851.01/983

The British Embassy to the Department of State

Aide-Mémoire

The proposals from both sides for a rapprochement between Generals Giraud and De Gaulle (though these as yet have not gone very far) make it desirable that His Majesty’s Government and the [Page 31] United States Government should begin to consider together what should be their future relations with the French Empire.

His Majesty’s Government assume that the United States Government, no less than they themselves, wish to see the French Empire united as soon as possible under a single authority making its maximum contribution to the war effort of the United Nations, and that while this result can only be achieved by agreement reached by Frenchmen with Frenchmen, the United States Government, like His Majesty’s Government, will promote the desired agreement so far as they can.

The best solution would be the establishment in Algeria on the soil of a department of France of a single authority in the place of both the French National Committee in London and General Giraud’s administration in Algiers. This authority would be recognised by the United States Government and His Majesty’s Government and no doubt by other governments merely as a de facto administration provisionally exercising French sovereignty over certain parts of France and over the whole French Empire (except Indo China) pending the establishment of a government chosen by the French people themselves. It would not be recognised as the Government or even as the provisional Government of France. It would however maintain relations with foreign Governments by informal exchange of representatives. It would be treated as an Allied power and be formally admitted to the ranks of the United Nations. Agreements relating to various parts of the French Empire would normally be made with this central authority and not with the local colonial administrations. Economic agreements might be made on a tri-partite basis like the agreements in respect of French Equatorial Africa and the Cameroons at present under negotiation between the British and American Governments and the French National Committee.

So far as French North Africa is concerned, the special powers exercised by the Allied Commander in Chief in virtue of his command of military operations would be redefined in a formal agreement concluded between the United States Government and the central French authority. The agreement recently concluded by His Majesty’s Government with the French National Committee about Madagascar might provide a possible precedent. In that agreement, French sovereignty, provisionally exercised by the National Committee, is expressly recognized and the special powers enjoyed by the Commander in Chief are conferred upon him by the National Committee. General Giraud has recently raised the question of respect for French sovereignty with the Commander in Chief (General Eisenhower’s telegram No. 3351 of December 28th) and it may be taken as certain that the Fighting French element in any new administration would be no less sensitive on this point. French North Africa would therefore [Page 32] be regarded as Allied territory in which the Allied Commander in Chief is vested with extensive powers rather than as quasi-occupied territory where he possesses the administrative authority. It would be essential to require as a counterpart that the central authority should conduct itself in all respects both internally and externally as an Allied administration.
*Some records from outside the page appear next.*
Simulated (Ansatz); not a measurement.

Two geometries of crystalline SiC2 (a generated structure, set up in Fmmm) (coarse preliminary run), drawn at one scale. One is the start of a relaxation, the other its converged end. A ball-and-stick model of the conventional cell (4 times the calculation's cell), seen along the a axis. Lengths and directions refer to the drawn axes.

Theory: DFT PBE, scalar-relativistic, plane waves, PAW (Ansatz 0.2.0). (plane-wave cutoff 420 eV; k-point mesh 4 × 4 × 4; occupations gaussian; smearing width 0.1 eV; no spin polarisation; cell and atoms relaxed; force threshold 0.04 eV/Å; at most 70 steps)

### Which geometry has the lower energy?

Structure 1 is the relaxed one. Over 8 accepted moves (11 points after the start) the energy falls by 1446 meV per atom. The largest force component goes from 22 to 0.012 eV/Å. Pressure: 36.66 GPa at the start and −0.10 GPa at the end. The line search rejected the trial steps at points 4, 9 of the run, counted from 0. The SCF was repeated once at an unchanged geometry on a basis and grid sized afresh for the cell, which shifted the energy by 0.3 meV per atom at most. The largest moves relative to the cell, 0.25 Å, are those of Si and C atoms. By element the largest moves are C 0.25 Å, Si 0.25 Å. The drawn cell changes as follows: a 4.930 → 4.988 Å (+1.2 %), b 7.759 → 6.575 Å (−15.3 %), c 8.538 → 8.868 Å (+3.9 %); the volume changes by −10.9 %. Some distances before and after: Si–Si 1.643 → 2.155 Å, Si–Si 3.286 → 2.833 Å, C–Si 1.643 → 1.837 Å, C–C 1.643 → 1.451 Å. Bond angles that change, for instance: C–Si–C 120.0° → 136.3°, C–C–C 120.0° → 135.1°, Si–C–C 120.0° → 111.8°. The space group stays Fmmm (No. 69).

It would be desirable that all links with Vichy should be severed or at any rate that any claim to unbroken succession through Darlan26 from Pétain27 should not be revived and also that a return should be made to the laws of the French Republic. His Majesty’s Government note from the Commander in Chief’s telegram No. 3124 of December 26th that these ideas have been mooted in Algiers. The National Committee would almost certainly press for their adoption as part of any agreement for fusion.

A statement of policy issued to Reuters on December 31st by Fighting French headquarters in London is of interest in this connection. The main point made is that unification of the military effort of the French Empire must result from the creation of a central provisional and administrative organ and not vice versa. The statement points out that this new unit which will include a population of 50 million and possess huge natural resources, as well as many vital strategic positions, would quantitatively take fifth place in importance among the United Nations.

  1. Adm. Jean François Darlan, former Vice President of the French Council of Ministers and Commander in Chief of French Land, Sea, and Air Forces. After the landing of Allied Forces Admiral Darlan was recognized as French High Commissioner in North Africa. He was assassinated December 24, 1942.
  2. Henri Philippe Pétain, French Chief of State.